Writers can spend a lifetime looking for their muse. That inspiration, which makes them want to get up and put pen to paper or fingers to keyboard. I’m lucky in that I’ve never had that problem. My biggest issue is being focused. I can sit and crank out short stories all day and all night, the challenge: being able to string together enough consecutive hours for it to make a difference.
Two years ago, that’s exactly where I was. I had plenty of great* ideas, but I was all over the place. It was one particular story that I was working on that helped me round the bend. It was a horror story about a faithful canine companion, his family, and a horde of zombies. The research was pretty light considering that I had always been a dog owner. Around the same time I started talking with folks about my writing “hobby.”
A wise friend of mine pointed out that although they felt my passion for writing, that there was something else there that I was missing: having a dog. She was right of course and after some symbolic resistance, I went hunting.

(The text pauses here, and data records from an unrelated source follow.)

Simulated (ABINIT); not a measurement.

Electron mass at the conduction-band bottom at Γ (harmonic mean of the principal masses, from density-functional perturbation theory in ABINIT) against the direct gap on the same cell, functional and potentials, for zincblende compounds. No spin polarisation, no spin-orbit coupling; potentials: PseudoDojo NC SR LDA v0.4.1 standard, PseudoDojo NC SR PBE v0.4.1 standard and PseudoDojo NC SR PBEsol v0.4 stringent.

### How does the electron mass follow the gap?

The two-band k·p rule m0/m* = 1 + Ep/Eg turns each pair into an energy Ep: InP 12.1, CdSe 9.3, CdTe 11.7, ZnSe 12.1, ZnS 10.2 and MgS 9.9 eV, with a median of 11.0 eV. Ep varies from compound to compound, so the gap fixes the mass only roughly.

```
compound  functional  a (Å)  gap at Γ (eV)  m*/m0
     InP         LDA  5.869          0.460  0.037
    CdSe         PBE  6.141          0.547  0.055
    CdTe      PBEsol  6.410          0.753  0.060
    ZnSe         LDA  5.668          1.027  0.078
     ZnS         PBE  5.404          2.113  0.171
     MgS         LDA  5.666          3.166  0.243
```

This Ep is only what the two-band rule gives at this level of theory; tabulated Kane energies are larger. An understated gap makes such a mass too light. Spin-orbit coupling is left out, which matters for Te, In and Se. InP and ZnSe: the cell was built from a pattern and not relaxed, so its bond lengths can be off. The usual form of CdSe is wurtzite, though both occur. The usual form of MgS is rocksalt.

It had to be a special dog. One like no other. Smart. Energetic. Lots of mileage left to go. It also had to be a rescue dog. The last point was an important one for me, given the number of dogs abandoned every year. I found the dog, went to an event where he was showing and met him. His foster parents couldn’t have been nicer and the dog was ideal. He sat their letting his foster mom’s 2 year old pulling on his ears and trying to ride him like a horse, all the while smiling through it all.
That would have made for a great ending… if it really ended there. Unfortunately, the dog in question had a lot of energy, and while it seemed like a good idea at first, it would not have been fair to take him in, given how much I work. I needed a dog that was more “broken in” and had “less needs.” Fair enough.
That’s when he showed up: Fifty pounds of the sorriest dog that you’ll ever meet. He would only look at you if he was sure that he couldn’t be caught doing it. Would only take a treat long enough to put it on the ground. And didn’t want to be there.
“That’s the dog for you,” proclaimed the volunteer.
He was easily the oldest dog there. ”He’s five, maybe six,” she told me. ”Give him a walk, go ahead.”
He wasn’t five or six, that was for sure, but he was obedient, and he had been in the shelter for several months. Whatever reason I had for not taking this dog in went out the window when I heard that. Several months in the pound and who knows how many on the road. Not a lick of interest in him and no one to come claim him. My mind was made up. It doesn’t matter if you run away from home or just get lost, everyone deserves to have someone looking for them.
I took him in that day. I’m not sure when he took me in.
It certainly was not on Day 1 when he tried to scale the iron fence on my porch. I don’t think it was after the three month mark when he started getting comfortable about being in the same room with me enough to sleep.
Sometime in the middle of it, slowly, but surely, we worked it out. At least most of it. We both like chasing rabbits in the park and watching the Simpsons. Sure there are compromises. He prefers blondes, whereas, I’m less discriminating (I’ll give him that, he is the true master of the double-take. )
Through it all, I know that when we get in, he knows where I’m most likely to be writing that day and takes up a comfortable position just out of reach to watch, or on those days when the world has taken a bit more than I could give he’ll come over and get in my face and give me that silly grin of his that he found again to let me know what really matters.
* Yes, I thought they were “great” at the time. Some still have promise after the first couple of drafts.
Epilogue (2011): That was Boo Boo. When I came home without a job one day and sat down on the floor trying to figure it all out, he was right there initiating snuggling for the first time. Three and a half years was exactly the right amount time to have together and when I think of him now it's of the spunky little guy who used to cheat by cutting across the field when we raced home, only to stop and catch site as the rabbits scattered away. It didn't matter that he couldn't catch them, his silly grin told me that he had caught everything that he wanted. And so did I.